And the AD-1 was only the beginning.


2: Starship.

In the eighties, the Beech Aircraft Corporation had a problem. It needed to replace its fabulously successful but long in the tooth King Air series of twin engined turboprops, and in doing so shake up the notoriously conservative general aviation market with something revolutionary. Something head and shoulders beyond the competition: An aircraft from the future.

Their project was the Starship.

The Beechcraft Starship is something from another world that you’ll have seen on the front covers of niche aviation magazines, if you're as weird as me. It was designed to create a step-change in general and business aviation, leaving aluminium behind and turning to carbon composites as a primary structural material. Super lightweight, rigid and exceptionally strong, composites are almost perfect for aviation, and indeed they’re everywhere now… but the eighties was almost too early to introduce these wonder materials, as manufacturing composite structures was still a morbidly expensive act of craftsmanship.

But someone has to be first, and it was to be the Starship! 

But Beech, and Scaled Composites which it had absorbed, was not satisfied with material changes alone, and Rutan’s team was given leeway for truly radical design. It needed to be quiet, comfy and capable of approaching 400 mph while retaining the classic fuel efficiency and short-field capability of traditional turboprop aircraft… and they delivered, but it didn't look normal. At all!

The main wing became rakishly swept-back near the root to assist in stall resistance and high incidence flight for short takeoff, which gave leeway for the rest of the design to become more efficiency-orientated. The propellors were rear mounted in a pusher configuration to maintain the cleanest possible airflow over the front of the aircraft and to reduce cabin noise. This configuration ruled out a tailplane, which drove a canard fore-plane configuration instead.

Well, that's one side of the story. Another is that pusher props and canards were taken as an entry condition of the design, driving compromises elsewhere, and the science-fiction sweep angle was as much to do with managing this than short-field performance. I'll let you draw your own conclusions.

Burt Rutan had explored canards before with kit planes and this was known territory for him, but for a business aircraft it was completely unique.

One of the less appealing aspects of pitch control on a standard aircraft is that the tailplane must often act in opposition to the main wing: A pitch-up motion requires that the tailplane push itself down, producing negative lift and sapping the aerodynamic efficiency of the aircraft. A canard foreplane, by contrast, can act in the direction of the pitching moment, a benefit to short-field performance. 

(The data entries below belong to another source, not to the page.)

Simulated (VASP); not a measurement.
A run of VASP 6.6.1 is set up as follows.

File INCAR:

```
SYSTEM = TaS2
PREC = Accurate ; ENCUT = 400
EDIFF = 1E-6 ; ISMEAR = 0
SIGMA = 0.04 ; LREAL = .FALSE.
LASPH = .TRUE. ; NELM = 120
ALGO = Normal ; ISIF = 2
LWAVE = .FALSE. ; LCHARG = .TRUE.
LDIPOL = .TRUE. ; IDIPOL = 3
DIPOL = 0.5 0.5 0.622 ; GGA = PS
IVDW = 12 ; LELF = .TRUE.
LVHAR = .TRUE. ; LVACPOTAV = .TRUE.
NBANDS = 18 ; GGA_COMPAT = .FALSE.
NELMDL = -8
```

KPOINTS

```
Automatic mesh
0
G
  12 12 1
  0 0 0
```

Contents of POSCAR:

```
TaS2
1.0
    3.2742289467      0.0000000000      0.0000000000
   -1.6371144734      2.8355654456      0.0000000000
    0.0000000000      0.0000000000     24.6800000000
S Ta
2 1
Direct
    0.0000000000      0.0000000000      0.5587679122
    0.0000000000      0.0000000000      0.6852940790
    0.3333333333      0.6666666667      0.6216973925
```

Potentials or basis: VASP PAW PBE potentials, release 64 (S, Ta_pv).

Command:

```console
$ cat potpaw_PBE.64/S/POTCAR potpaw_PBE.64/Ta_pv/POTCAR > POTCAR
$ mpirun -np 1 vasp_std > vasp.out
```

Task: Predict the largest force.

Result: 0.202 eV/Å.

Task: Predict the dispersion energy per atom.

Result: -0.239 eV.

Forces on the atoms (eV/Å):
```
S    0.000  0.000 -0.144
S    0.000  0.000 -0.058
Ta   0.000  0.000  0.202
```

Another strange feature of the Starship was the lack of a central tailfin, which was a deliberate noise-reducing measure: A pusher-prop configuration places the props a little too close to the vertical fin for comfort, and pressure oscillations from the props can cause cabin vibrations that are amplified by the fin. Rutan’s team chose to remove it, replacing it with extended winglets on the end of the plane’s skinny main wing. In doing so, the function of vertical stabilizer and drag-reducing wingtip sail were combined, saving weight and improving efficiency even further; something that would have been impossible with a conventional configuration. 

Incidentally, if you want an explanation of how tailfins and canard fore planes stabilize an aircraft, check out the article linked below which goes into dizzying detail. 

As for the winglets themselves, the function of these are to weaken the vortices that curl-up at the ends of a wing from the interaction between high pressure under the wing and low pressure above. These vortices push the air between them downwards, which tilts the incoming airflow, creating  a component of lift that acts in opposition to the direction of aircraft flight; in short, drag. We want to reduce drag, and so a winglet, or wingtip sail, aims to weaken this vortex and reduce induced drag on the plane. Scaled Composite’s idea of combining this feature with a vertical tailfin was genius. 

And the aerodynamic sleight-of-hand didn’t end there, for the canards up at the front of the plane had another Weird Trick to play to trim the aircraft…

During takeoff or landing, the main wing needs to generate as much low speed lift as possible, even at the expense of efficiency, and so flaps are extended to change its profile and steepen the lift curve for the wing. This works, but it pushes the aerodynamic centre backwards. To make up for that, a tailplane or foreplane would usually need to apply elevators up or down to counteract the nose-down pitching moment caused by the flaps and stabilize the aircraft. Burt Rutan decided this was wasteful, and thought of another, slicker, way to do the same thing.

He just changed the canard’s angle of sweep, tilting the entire foreplane either forwards or backwards!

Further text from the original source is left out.